That's Too Much, Man!

That Went Well

  • Nina Simone's cover version of Janis Ian's song "Stars" closes this season finale, and it resonates with the overall atmosphere of the ending. The version heard over the credits ends with the sound of a needle at the end of its groove, making the ending even more haunting.
    But anyway, I'm trying to tell my story...
    Janis Ian told it very well,
    Janis Joplin told it even better,
    Billie Holiday even told it even better...
    We always, we always, we always have a story...

    Season 4 
General
  • Saint Motel's "Cold Cold Man", the song playing in the Season 4 trailer, beautifully fits with the preview for this season, and there's some Fridge Brilliance in a song that talks about a man being unable to express his love being the theme for this season.

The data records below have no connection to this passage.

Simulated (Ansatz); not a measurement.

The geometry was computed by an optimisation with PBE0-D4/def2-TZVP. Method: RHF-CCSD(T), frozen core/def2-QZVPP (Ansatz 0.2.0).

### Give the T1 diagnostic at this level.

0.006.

See Mister Peanutbutter Run

  • This episode concludes with "I'm Mr. Peanutbutter", which is yet another catchy, alternate parody version of "Back in the '90s", but this time, it's from Mr. Peanutbutter's point-of-view, as he makes some weird promises for his political campaign in the California gubernatorial election.

The Old Sugarman Place

Stupid Piece of Sh*t

  • K. Flay's "Blood in the Cut", which plays over during Bojack's inner monologues. It's a fitting song for somebody who wants to drown out their self-loathing with anything they can get their hands on.
    Guess I'm contagious, it'd be safest if you ran
    Fuck, that's what they all just end up doing in the end

Ruthie

  • Tank and the Bangas' "Oh Heart", heard over the closing credits. That rinky-tink style of the piano particularly, especially for the disparity between how sad the episode is and how upbeat the song is.

What Time Is It Right Now

  • Jenny Owen Youngs' "Wake Up", the final song of this season finale, which plays over during Hollyhock's and BoJack's phone call, in which she is very happy to have him in her life as a brother, and he gives his first genuine and sincere smile in the entire show. The music perfectly crowns what is, to many, the most heartwarming moment of the show thus far.
    Make way for the new time
    Can't wait on the side lines

    Season 5 
General
  • "Back in the '90s" is remixed a few times this season: "The Dog Days Are Over" plays a Vietnamese dub of the song; "The Amelia Earhart Story" has a lilting acoustic guitar cover; "Free Churro" has a pipe organ funeral dirge; "Mr. Peanutbutter's Boos" has a Halloween-style cover; and "Ancient History" has a high-energy metal version.

The Light Bulb Scene

  • "Los Ageless", by St. Vincent, plays at the beginning and end of the episode, foreshadowing Bojack's Sanity Slippage throughout the season, as both times it plays the scenes are identical.

Planned Obsolescence

  • "Break My Fall", by Doc Robinson, is a cool and chill ballad sung with a guitar that matches nicely with the melancholic though lightly hopeful tone of the episode's end, with Bojack making a selfless action that goes awry, Todd breaking up with Yolanda to look for someone with whom he has more in common, and Mr. Peanutbutter entering a new relationship.